Every once in a while, one comes across something so trivial yet so flattering. I was fortunate enough to attend the International Telecommunications Society 18th Biennial Conference in Tokyo last week. I attended the panel on radio spectrum on the last day of the conference. Two of the four papers presented on the spectrum panel were derived in some way from research I published in 2009.
The first paper was the History and Conceptual Development of Spectrum Commons in the USA by Nattawut Ard-Paru of the Chalmers University of Technology. The historical treatment of her paper was taken from taken from Coase (1959), Hazlett (1998) and my Unlicensed to Kill: A brief history of the FCC’s Part 15 Rules. Not bad company to be in!

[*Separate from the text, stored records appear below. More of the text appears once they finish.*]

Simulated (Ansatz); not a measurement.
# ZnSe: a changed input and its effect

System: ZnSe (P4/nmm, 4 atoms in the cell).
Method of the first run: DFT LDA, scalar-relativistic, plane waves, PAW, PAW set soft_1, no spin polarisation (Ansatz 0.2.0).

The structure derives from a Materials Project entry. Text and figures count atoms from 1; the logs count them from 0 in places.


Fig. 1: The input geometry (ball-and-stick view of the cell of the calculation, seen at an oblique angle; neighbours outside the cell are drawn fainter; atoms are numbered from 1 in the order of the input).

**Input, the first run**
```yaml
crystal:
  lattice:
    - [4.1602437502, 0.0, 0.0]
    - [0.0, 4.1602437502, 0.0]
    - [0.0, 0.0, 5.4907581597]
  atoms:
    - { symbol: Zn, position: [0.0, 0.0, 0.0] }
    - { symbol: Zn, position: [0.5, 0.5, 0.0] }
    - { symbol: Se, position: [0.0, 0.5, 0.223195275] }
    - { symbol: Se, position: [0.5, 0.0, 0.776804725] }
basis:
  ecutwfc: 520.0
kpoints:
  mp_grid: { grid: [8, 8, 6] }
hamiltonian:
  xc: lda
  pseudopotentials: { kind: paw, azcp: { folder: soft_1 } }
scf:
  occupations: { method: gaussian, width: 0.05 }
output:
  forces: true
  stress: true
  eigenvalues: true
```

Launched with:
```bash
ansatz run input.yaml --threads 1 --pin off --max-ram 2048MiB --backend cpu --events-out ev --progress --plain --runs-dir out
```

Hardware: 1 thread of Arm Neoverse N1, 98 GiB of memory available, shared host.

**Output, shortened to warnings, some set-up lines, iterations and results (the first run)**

The fourth paper on the panel was Exclusive Spectrum Rights vs. Spectrum Commons by Dr. Kiyotaka Yuguchi of Sagami Women’s University. Dr. Yuguchi reviews some of the recent literature in an attempt to synthesize commons and exclusive rights approaches. He then develops certain extensions to my 2009 spectrum pricing model in my paper Next Generation Spectrum Regulation for Europe: Price-Guided Radio Policy. Dr. Yuguchi looks at the marginal rate of substitution for technology for spectrum. This is admittedly only implicit in my interference function. He makes it explicit. However, this is what I had hoped people would do with the basic model – add complications and refinements which I did not have the resources to do in the original paper.
Insight: I have been working in radio communications for nearly a decade. It was so encouraging for me to see that my recent work is having such an important impact on the direction of current research. If you work hard enough and long enough, you every once in a while you earn bragging rights.